Rosario and Smith are two opposite prospects, but they also may be my two favorite Day 2 picks by the San Francisco Giants. Rosario is a soft-hitting glove-first shortstop committed to the University of Southern California, while Smith is a promising bopper with incredible raw power.

It’s often very difficult to project high school shortstops to stick at the position, but Rosario is considered one of the best bets of the high school class. Baseball America’s Carlos Collazo called him “the most polished P.R. prospect in the class.” Rosario has shown quick hands at the plate but currently lacks the strength to drive the ball.

Rosario is young for the class. He won’t turn 18 until June 16th and has room to bulk up, which could give him enough power to be a productive everyday player.

No one has ever questioned Armani Smith’s power. C.C. Sabathia’s nephew shares his uncle’s powerful frame. When the 6’4″, 215-pound outfielder connects, the ball goes a long way. According to Baseball America, some scouts are willing to max out the scale and give Smith a rare 80-grade raw power.

In my immediate reactions to their Day 2 picks Rosario was my favorite pick of the day. The more research I do, the more I like Smith. A big part of that is how much he reminds me of top pick Hunter Bishop.

Smith played shortstop at California powerhouse De La Salle, but he’s moved around the diamond in college and currently is a fringe right fielder who will probably have to move to left.

Like Bishop, Smith struggled in his first two seasons in college, unable to even slug .400. Before this season, he worked with UCSB associate head coach Donegal Fergus on a new swing to maximize his launch angle.
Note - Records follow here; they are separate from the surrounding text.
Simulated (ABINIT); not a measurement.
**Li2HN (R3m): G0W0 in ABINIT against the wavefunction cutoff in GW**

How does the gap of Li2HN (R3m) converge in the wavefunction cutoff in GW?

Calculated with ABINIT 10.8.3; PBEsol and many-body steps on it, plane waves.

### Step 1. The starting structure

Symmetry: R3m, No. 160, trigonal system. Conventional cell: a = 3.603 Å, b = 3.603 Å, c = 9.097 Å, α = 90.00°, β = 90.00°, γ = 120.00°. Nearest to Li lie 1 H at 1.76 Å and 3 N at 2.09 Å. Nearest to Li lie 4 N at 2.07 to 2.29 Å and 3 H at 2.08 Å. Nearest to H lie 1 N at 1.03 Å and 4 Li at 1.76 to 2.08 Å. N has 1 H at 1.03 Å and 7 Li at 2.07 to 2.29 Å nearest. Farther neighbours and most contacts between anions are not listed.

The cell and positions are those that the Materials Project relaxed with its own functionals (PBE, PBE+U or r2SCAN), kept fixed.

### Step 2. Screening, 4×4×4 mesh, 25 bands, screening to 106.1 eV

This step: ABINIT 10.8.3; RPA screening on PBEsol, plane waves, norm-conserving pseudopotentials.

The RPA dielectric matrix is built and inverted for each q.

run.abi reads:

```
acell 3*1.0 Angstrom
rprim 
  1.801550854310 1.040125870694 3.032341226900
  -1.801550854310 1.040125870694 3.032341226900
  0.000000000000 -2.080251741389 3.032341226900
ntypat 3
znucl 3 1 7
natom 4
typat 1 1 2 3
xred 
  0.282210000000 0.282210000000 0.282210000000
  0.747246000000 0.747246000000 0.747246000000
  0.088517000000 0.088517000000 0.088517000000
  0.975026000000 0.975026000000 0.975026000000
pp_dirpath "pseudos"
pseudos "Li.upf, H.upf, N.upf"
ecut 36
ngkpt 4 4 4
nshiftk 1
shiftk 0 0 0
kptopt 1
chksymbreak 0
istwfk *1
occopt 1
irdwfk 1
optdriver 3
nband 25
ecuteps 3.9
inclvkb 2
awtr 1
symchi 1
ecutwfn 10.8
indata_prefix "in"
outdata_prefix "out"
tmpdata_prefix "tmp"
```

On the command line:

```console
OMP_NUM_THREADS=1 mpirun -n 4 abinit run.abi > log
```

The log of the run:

Smith saw immense improvements, knocking 11 home runs alongside a .325/.395/.636 line in the pitching-oriented Big West Conference. Furthermore, even with the increased power, his strikeout rate was a manageable 15 percent.

Smith and Rosario both are very likely to sign and there’s no reason to believe their bonuses will differ much from slot.

The first pitcher the Giants selected was Texas Tech starter Caleb Kilian. His numbers at Texas Tech aren’t overly impressive (13 GS, 71.2 IP, 7.3 K/9, 2.0 BB/9), but Giants brass hope his command will allow him to become a back-of-the-rotation starter.

At this point in the draft, acquiring anyone able to contribute at the big league level is a boon, and Kilian was probably the safest starter still available.

The 6’4” righty moved into the Texas Tech rotation last season after the team was depleted by injuries. After holding his own to close the season, he’s been in the rotation ever since.

His low-90s fastball is quite straight, but he knows how to work it off 50-grade curveballs and changeups. Pitchability is Kilian’s game and as a 22-year-old redshirt junior, he’ll likely start his pro career at High-A in 2020.

Normally, I’d expect a junior to receive a slot bonus, but as a redshirt-junior, it’s difficult to know if Kilian may be more tempted to take senior-level money to get turn pro.

Whiteman and Houghtby are both senior sign shortstops that will likely receive significantly below-slot signing bonuses that will be reallocated to other picks, most notably 11th-round pick Trevor McDonald.

Whiteman’s calling card is his speed. As a senior at Yale, the Rhodes Scholarship nominee (with a 3.97 GPA in chemical engineering) was a perfect 34-for-34 on stolen base attempts. He also consistently put the ball in play while showing the defensive potential to stick at shortstop.

Houghtby is a great defensive shortstop who didn’t hit much over his first three seasons at San Diego. As a senior, he tallied a career-high 12 doubles and five home runs while posting a .341/.438/.512 batting line and recording more walks (23) than strikeouts (21). His glove puts less pressure on his bat, but he will need to hold onto some of those senior year improvements to become a relevant prospect.